It's a rare, but fantastic thing to find a game that feels like the result of a singular artistic vision. To find one that also happens to be a genuinely comic vision is like tripping over a unicorn. Playing Jazzpunk, from developer Necrophone Games, was like tripping over a unicorn who just happened to share my particular appreciations for goofy puns, technological ephemera, and Saul Bass. This is a clear and coherent vision of absolute nonsense, a work of pure absurdism glued together by a consistent, deadpan delivery and a perfectly curated visual style. It signals from its opening minutes precisely what's in store for the player, yet still finds ways to surprise and delight you through moment after moment of concentrated ridiculousness. Put more succinctly, Jazzpunk is probably the funniest game I've played in a long time.
In it, you are Polyblank, a sort of freelance spy for an agency that runs espionage jobs for just about anyone, it seems. Your shifty drunk of a boss feeds you Missionoyl pills to send you out on assignments that always sound like spy game boilerplate on paper, but descend into complete and utter insanity almost instantly upon your arrival. Describing that insanity is challenging, because so much of Jazzpunk's comedy comes not from individual conversations or situations, but from the breakneck pace at which it fires off the stupidest, most unpredictable happenings it can muster. Think of the rhythms of comedies like Airplane! or The Naked Gun, but with a far more brazenly psychedelic bent.
What's impressive about Jazzpunk's unusual brand of comedy is that it actively lets the player participate in the nonsense happening around them. Funny things aren't just said and done in front of you. You are invited to poke and prod at every strange piece of this world until every ounce of funny has been extracted. In some respects, Jazzpunk resembles something like Gone Home, or Blendo Games' Thirty Flights of Loving. It's more about exploration and interacting with the world than straight-up task achievement. Each chapter of the game has specific objectives that must be met to proceed--steal back tech stolen by the Russians, acquire a cyber-kidney currently embedded in a mark, steal a briefcase from a vacationing target, and so on--but just going straight for those objectives misses the larger point of the game.

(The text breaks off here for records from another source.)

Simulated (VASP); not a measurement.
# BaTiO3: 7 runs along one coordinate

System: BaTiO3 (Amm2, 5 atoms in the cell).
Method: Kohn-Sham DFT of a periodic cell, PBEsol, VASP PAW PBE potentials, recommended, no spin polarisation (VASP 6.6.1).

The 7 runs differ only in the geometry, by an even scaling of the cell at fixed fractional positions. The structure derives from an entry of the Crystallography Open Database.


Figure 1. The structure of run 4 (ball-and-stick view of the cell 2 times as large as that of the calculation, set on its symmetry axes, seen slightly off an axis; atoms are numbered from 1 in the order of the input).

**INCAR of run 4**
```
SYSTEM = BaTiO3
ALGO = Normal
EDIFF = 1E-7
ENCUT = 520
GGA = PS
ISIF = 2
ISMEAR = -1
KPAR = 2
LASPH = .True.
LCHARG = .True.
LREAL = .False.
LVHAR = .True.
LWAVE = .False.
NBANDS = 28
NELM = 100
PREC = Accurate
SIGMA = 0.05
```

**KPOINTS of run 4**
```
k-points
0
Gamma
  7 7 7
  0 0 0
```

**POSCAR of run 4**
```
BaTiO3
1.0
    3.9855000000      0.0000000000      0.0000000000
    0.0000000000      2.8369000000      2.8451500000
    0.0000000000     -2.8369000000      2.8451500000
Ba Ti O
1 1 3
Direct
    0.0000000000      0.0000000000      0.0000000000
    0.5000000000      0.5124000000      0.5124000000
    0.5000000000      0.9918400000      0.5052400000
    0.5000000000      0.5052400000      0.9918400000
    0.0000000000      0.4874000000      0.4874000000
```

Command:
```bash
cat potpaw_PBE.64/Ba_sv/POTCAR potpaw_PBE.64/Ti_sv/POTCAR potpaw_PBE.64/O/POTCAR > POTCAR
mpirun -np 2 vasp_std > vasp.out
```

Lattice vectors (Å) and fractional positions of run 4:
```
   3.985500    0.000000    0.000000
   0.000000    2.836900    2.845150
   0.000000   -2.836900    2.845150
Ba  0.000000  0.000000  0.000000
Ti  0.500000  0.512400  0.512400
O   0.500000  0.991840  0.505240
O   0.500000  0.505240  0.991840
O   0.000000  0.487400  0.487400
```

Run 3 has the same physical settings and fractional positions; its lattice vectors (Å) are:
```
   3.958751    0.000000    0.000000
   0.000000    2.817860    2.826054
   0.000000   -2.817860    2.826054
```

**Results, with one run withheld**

In the first mission, I spent nearly 30 minutes just talking to the many crazy idiots that populate the world, performing bizarre side jobs for them, uncovering unseen minigames, and trying to touch every single touchable object to see what strange thing would pop out of it. What does pop out could range from one of a long list of peculiar lines of dialogue, to a playable, matrimonially-themed first-person shooter called Wedding Quake. Jazzpunk throws non sequiturs at you from every which way, and does so at such a rapid clip that there's scarcely ever time to process what you've just wandered into.
And yet there is, astonishingly, a cohesive feel to all of this. Throwing a million silly gags out every which way is no surefire way to create successful comedy, but Jazzpunk manages to keep things unpredictable while retaining a sense of pace and rhythm. There is a consistency to its delivery, an unexpectedly focused style that makes all this more than just a bunch of thrown together funny-sounding words and visuals. Its aesthetic is coherent, if entirely odd, mixing together Cold War-era pop culture imagery with belligerently delivered spy movie tropes, and characters who all look like gender designations on restroom signs. It's all completely nuts, but in an extremely, amazingly specific way.
Perhaps because it involves the player so heavily in its punchlines, Jazzpunk mostly keeps things very simple. Those minigames? Never terribly difficult, nor deep. Those mission objectives? Usually quick and easy to accomplish. Also, you can't lose the game under any circumstances. That simplicity prevents any joke from being kneecapped by frustrating gameplay, but it also makes progressing through it a breeze. Playing with an eye toward finding every gag will probably take just a little under three hours, but it's not too likely you'll find all of them on your first play through. I happily went through Jazzpunk a second time, and found at least a half-dozen things I'd completely passed by the first time around. Even more importantly, I didn't mind playing through the jokes I had already seen a second time. Even without the surprise factor, they were still funny. That's a mark of any great comedy, regardless of what medium it originates from.
To describe any more of Jazzpunk would be to its detriment. It's best experienced unawares, so that the full weight of its weirdness can be imparted without the burden of expectation. Suffice it to say I think just about everyone should play Jazzpunk, though I'll concede that its specific brand of humor might not jive with everyone's sensibilities. Frankly, you can watch just about any two minutes of Jazzpunk and probably know right away if it's for you or not. Every individual gag is its own bizarre thing, yet still feels like an accurate encapsulation of the greater whole. It takes a strong, creative, thoughtful comic voice to pull something like that off. In Jazzpunk, Necrophone Games has demonstrated that it has that voice, and it deserves to be heard.